Hi Dmitry, all,
Things are looking really good now, f-i-n-a-l-l-y! Last weekend, after
thinking "no more changes" again, I thought of a couple more improvements,
hah, and now I think there isn't much that could be improved.
So it should be fully alive this weekend, flying, with the fastest/smallest
parameter parsing we could imagine, across all of PHP! I guess that means
start looking for it next week...? :-) I may just send a patch sooner
without even writing up an explanation about parts first like I planned.
More below...
----- Original Message -----
From: "Matt Wilmas"
Sent: Wednesday, August 05, 2015
Hi Dmitry,
[...]
Unfortunately (only because I said "same macro syntax," but no big
deal),
the syntax had to be changed, from:
ZEND_PARSE_PARAMETERS_START[_EX](...)
Z_PARAM_*(...)
Z_PARAM_*(...)
ZEND_PARSE_PARAMETERS_END[_EX]
to
ZEND_PARSE_PARAMETERS_START[_EX](...)( // Parentheses
Z_PARAM_*(...), // Comma-separated
Z_PARAM_*(...)
) ZEND_PARSE_PARAMETERS_END[_EX]
Errors in nested macros might be very difficult to understand :(
I would prefer not to use nested macros without a significant gain.
[...]
Anyway though, it doesn't matter much; not sure what you'll want to do
with all the possibilities I have! And a simple script converts
occurrences to the new syntax for testing (instead of bigger patch).
Significant gain? Nope. :-) I only did that in order to use the "static"
storage specifier in one place, for a pointer to the packed rodata,
instead of filling it at runtime. But I think the file size was the same
with or without static, even though it saved instructions. So not a
requirement, just part of my experiments
I was wrong about this; there is "significant gain." Few days after last
message, I couldn't even figure out my own code, haha, trying to remember
what I tried, when. Anyway, the macro change was NOT to try the "static"
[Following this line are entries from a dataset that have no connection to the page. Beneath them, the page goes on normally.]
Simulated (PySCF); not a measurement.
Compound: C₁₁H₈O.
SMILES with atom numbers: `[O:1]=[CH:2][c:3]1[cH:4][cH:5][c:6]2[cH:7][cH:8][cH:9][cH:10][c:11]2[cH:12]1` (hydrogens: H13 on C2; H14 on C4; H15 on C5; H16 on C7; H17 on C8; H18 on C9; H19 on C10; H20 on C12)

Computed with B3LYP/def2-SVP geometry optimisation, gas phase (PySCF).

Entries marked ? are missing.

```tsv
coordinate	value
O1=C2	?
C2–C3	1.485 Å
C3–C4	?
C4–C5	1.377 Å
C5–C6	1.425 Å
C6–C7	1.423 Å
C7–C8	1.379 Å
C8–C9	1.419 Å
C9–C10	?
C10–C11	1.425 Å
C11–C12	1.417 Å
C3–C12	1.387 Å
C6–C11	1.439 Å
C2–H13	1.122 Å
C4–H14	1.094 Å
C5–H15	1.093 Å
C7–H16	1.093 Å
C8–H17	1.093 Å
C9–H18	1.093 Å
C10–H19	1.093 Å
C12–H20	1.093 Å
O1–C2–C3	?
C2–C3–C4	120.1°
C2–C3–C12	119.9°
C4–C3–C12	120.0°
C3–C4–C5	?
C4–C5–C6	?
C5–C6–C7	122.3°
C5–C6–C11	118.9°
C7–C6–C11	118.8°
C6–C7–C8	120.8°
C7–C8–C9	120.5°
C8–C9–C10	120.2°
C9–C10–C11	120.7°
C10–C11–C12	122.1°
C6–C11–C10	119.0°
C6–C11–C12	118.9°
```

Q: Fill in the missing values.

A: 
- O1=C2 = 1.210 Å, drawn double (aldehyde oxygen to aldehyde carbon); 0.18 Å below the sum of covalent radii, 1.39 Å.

specifier (came later), but is the basis for the compiler "magic" that
allows the &dest vars to never be referenced -- e.g. no lea, etc. for
function. So the minor macro change is important.
Like I said, the BIG neat thing is getting the same optimization (all
except the "static" part) for the *traditional* ZPP. I hadn't touched it
since last message until this week (doing other stuff and too sick ~4 days
to do anything :-/) and wanted to check closer to final code before
replying -- but still looks good with GCC so far!
Clang 3.4 is also generating perfect code for compile-time parsing of
traditional ZPP's format string. I'll monitor it and GCC closely as final
changes are made. I haven't tried older versions yet to see if there's a
minimum version to get compile-time transformation.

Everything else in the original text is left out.